Doug Martsch is angry.
Nearing the end of a seemingly enjoyable set Tuesday night at Brooklyn’s venue of pleasing, Polish pride, Warsaw, egomachine Martsch decided to dose the crowd with a dash of not so subtle political rhetoric. A short 10 minute film narrated by Calvin Johnson depicting the injustices of (you guessed it) the Bush administration and their war on ecoterrorists was played on a medium sized screen and soundtracked by an instrumental Halo Benders tune. Some people clapped, some people scowled and a drunk guy did the unimaginable…he hurled a plastic cup at the stage.
In the realm of rowdy crowd antics this was no Altamont. Hell, the cup wasn’t even full. But for a good 60-90 seconds Martsch was seriously perturbed and would continue to bring up the event approximately 3 more times before the night was over demanding to know who the culprit was so he didn’t “sign that fuckin’ dude’s ticket or something.”
“He should just stick to the music,” quipped a sheepish crowd member.

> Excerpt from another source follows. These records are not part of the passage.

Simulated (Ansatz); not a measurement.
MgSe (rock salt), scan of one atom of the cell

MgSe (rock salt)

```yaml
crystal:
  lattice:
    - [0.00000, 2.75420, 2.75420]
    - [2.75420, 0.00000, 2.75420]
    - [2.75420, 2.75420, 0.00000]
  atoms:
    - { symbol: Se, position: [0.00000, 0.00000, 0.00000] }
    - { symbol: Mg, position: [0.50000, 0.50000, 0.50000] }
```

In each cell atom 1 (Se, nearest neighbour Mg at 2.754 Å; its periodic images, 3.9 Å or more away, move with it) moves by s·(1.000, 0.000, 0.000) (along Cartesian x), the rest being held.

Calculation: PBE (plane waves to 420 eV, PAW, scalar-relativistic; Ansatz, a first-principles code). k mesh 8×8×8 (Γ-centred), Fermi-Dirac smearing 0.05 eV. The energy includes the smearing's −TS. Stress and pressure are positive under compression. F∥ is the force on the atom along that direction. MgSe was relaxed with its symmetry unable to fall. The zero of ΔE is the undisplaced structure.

When they weren’t turning the venue into a ad hoc political rally, Martsch and the gang were truly at their best displaying pieces of work from their ciritcally acclaimed You In Reverse and nearly every album that came before it. “Traces” kicked off the evening with an extended bridge highlighted by the Spill’s massive three guitar irruption. Built to Spill always had a knack for birdging the gap between the empty-headed jam band fans and the hipsters of various zip codes throughout the USA and their live show attendees and performances reiterate this notion thoroughly. For every cloud of pot smoke and dreadlocks there was a mop of unkempt hair and youth medium t shirts. And for everry jangled, Pavement inspired pop selection (“Big Dipper”) The Spill didn’t so much counter as they complemented themselves with drawn out, thoughtful classics (“Kicked It In The Sun”). More recent cuts such as the masterful “Conventional Wisdom” bled the ears of all those listening in the most wonderful of ways and a cover of the anti-war song “Rearrange” by the obscure but seminal reggae outfit the Gladiators let the spotlight shine soley on Martsch and swayed the crowd both east and west. The Spill also premiered two brand new songs (titles withheld) both in a familar and playful vein and intensified by signature, caustic guitar lines. Fan favorite “Carry the Zero” ended the set and Doug being Doug didn’t even bother to leave the stage prior to the encore opting to stay it alone admist the hoot and hollers of his fans and play with his projector set up. When the other band members decided to rejoin their bearded leader on stage they launched into a self-serving version of “Randy Described Eternity” that was marred by more noise than melody and carried on close to 30 minutes or as a fan put it, 3-4 other songs’ length.
By the show’s end my subway line was down and I somehow wound up in Bushwick talking with an ex-convict about urban plight and how giving him my ATM card won’t solve the bigger problems. But all in all I can’t complain and even if I could, my whines and sighs are nothing compared to Doug’s.